Let me talk about shark attacks for a moment (it seems appropriate as we were looking at then yesterday with my kids).
They make headline news all the time. Everyone is petrified of shark attacks. They make movies about shark attacks (some better than others). Sharks are seen as this deadly threat to humankind.
But the actual underlying statistics are rather interesting.
There are almost 500 species of shark. Only 3 of them have ever committed fatal attacks on humans. Yes, less than 1%.
On average sharks attacks number under a hundred per annum (roughly 70 odd, more often than not through human stupidity) worldwide, and deaths are in single figures. Yet we are petrified of sharks. We scandalize them on television, they are hunted for the supposed prowess and sometimes to 'keep us safe'.
Humans kill over 100 million sharks every year.
There are 18 species animals that are responsible for more deaths every year, on average, aside from humans of course. Horses, deer, cows, elephants, hippos and domestic dogs are all more deadly (and one of those we keep in our houses, and one of those use as for entertainment). Some of those by quite a margin (Deer primary kill us by putting their antlers through our windscreens, but cows? Those things are mean when provoked!)
Mosquitos kill up to a million people per annum.
More Americans die from 'inhalation of gastric contents' that there are actual shark attacks.
More Americans die from 'ignition or melting of nightwear' than die from shark attacks.
But yes, let's focus on sharks to make us 'feel safer'. Of the several million people killed every year by animals, let's focus on the single digit number and not the millions. Or hundreds of thousands. Or even hundreds. The single digits, because they are 'scary' and keep us awake at night.
Sharks don't have a Reddit forum to discuss their sexual desire for eating humans thankfully. Otherwise they would be perceived as even more scary...
Now apply the same logic to trans people in bathrooms. Only the difference here is that there aren't 70 attacks in the past year you can even find. There are one or two, if that, tenuously linked to being trans and passed around like sacred stones among the anti-trans lobby. And few if any of those are in the 'safe spaces' you talk about. Yet we trans people have been using them for decades already. Self identification or not.

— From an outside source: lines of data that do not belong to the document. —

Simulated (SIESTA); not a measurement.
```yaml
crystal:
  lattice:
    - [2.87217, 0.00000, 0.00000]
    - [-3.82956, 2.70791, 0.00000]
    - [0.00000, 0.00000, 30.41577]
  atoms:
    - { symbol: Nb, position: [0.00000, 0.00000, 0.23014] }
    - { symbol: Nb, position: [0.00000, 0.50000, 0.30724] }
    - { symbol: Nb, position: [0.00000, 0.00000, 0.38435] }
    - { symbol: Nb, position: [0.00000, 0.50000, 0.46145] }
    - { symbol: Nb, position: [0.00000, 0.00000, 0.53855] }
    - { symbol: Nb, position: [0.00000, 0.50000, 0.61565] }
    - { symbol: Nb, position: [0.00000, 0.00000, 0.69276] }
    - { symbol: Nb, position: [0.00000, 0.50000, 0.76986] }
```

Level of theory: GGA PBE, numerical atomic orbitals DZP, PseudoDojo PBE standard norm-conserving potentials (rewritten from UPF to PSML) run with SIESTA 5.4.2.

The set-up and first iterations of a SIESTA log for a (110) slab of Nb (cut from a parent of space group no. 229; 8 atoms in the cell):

But trans people in the media are often portrayed as villains or perverts (I'm guessing you watched Silence of the Lambs?). The media turns us into sharks (yup, that's a battleground I'm engaged in on a different front). Then factor in the masturbatory fiction found on Reddit and bingo you have a mental picture of a trans person as a hairy assed knuckle dragging man with a deep voice pawing at the door of the ladies bathroom with one hand fumbling in his knickers (misgendering deliberate for effect, I hasten to add).
Real life couldn't be further from the truth. There are still few, if any, cases of an actual 'shark attack'. But the fear is there.
Fear is a incredibly powerful motivator. It does make us irrational and triggers primitive responses, especially when it comes to protecting our young. I fully understand that desire to protect yourself and your offspring (I have two daughters, one just turned 13 - protecting them from sexual predators is one of my primary concerns as well). Vilifying trans people as sharks is not the answer (we aren't even sharks).
Here is what you could be doing instead:
- Getting behind campaigns to provide better Sex and Relationship Education
- Asking for improvements on reporting and communication around sexual offences
- Redefining the sexual offences in this country (rape is only rape if it involves a penis in the UK!)
- Getting behind the campaign to make misogyny (e.g. cat-calling) a hate crime (you probably don't want to because the campaign was started by someone that identifies as non-binary - but here is the campaign link anyway - chn.ge/2ddecnG )
Those are just a few starters. And focusing at the mosiquto end of the animal attack scale (especially the misogny one. How much safer would women feel if cat-calling were made illegal?!?)
The trans agenda is on your side with all of the above (like we pretty much started the last one. And were any of you standing outside Parliament chanting for better sex education this year?)
We also want a safer world with less predatory attackers, we want safety for ourselves and for our children just as much as you do.
You don't need to believe in being trans to stand with us. All we really need is some solidarity, respect for our pronouns and the chance to coexist peacefully.
And realise that we want to use the bathroom to pee.